Building coalitions. A movement for workers can’t happen without workers and it can’t happen without community support. Often you do see students trying to do it without workers. It’s funny: a lot of people come to this by learning about Rawls or whatever in some class and they get these ideas of justice. They are like, “Maybe people at the bottom of the ladder should be higher up. Maybe they should be paid enough to spend some time with their kids.”And they go off and start a campaign to make that happen and sort of assume that the workers will play as little of an active role as they have before.

That’s a really flawed, problematic approach and one that’s destined for failure or at least partial failure. Because the most important part of this, in my view, is worker empowerment. The assault isn’t of a purely economic nature, it’s also an assault on dignity. What we’re fighting for here is one another’s dignity. The work you do, the process of doing it, must be one that respects dignity and recognizes the fundamental equality that exists. It’s this word that gets tossed around irreverently: solidarity, which I think is an extremely powerful concept.

There is the argument that what students do here is patronizing. But you have to recognize the reality of the power that students have. Students need to recognize and do what they can to share power, access, resources, knowledge, and all the things that they have. It’s not enough for students to go to into office hours and talk a lot about how workers need to be paid more and how workers need a voice on campus. What they should be doing is asking workers if they want to come office hours, even though office hours aren’t for workers-- or maybe there should be office hours for workers. And the only way that idea gets introduced is when workers and students demand it.

Workers need to help of students and the validity and legitimacy that they can offer in front of an administration, and in return, students get the legitimacy of working with workers- the legitimacy that the demands are real. A real good elucidation of these principles is on the United Students Against Sweatshops website. Check out the principles of unity.

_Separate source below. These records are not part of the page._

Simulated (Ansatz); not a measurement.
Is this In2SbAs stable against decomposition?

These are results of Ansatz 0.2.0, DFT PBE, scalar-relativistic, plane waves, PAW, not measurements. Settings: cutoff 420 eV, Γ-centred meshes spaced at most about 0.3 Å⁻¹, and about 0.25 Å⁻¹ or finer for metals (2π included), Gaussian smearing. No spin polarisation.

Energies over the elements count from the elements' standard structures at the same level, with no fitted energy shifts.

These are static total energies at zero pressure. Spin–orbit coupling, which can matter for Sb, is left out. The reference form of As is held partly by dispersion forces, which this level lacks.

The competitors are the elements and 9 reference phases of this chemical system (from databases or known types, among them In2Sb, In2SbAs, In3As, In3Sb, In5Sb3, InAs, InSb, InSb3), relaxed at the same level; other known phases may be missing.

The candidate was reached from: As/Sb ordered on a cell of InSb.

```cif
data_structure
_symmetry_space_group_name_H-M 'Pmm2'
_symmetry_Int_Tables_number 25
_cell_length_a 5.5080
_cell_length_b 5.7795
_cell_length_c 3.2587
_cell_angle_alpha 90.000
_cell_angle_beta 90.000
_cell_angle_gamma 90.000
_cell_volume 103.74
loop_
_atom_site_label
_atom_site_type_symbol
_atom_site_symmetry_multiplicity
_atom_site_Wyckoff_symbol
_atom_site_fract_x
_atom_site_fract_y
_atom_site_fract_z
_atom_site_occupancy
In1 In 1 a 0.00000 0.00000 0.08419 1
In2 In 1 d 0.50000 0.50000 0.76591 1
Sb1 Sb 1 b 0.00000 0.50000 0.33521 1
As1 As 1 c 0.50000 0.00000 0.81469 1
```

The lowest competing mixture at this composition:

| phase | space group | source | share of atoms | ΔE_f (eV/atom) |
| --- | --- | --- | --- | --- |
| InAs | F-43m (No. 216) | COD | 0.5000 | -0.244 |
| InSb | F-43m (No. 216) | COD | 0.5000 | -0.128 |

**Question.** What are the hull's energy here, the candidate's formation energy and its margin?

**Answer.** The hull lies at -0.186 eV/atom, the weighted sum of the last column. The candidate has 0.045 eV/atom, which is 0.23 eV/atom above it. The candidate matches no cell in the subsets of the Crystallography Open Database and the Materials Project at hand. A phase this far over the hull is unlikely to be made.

How did we know that using the press was going to be an effective tactic? I mean, we had to think about where we had power. We clearly aren’t going to use physical force, we were not going to try to wrestle President Rudenstine to the ground and twist his arm until he agreed to a living wage. But we could do that metaphorically through public shaming. I mean, what else do we have but the moral impact of the issue? What can you appeal to beside a basic sense of justice? There isn’t really much else.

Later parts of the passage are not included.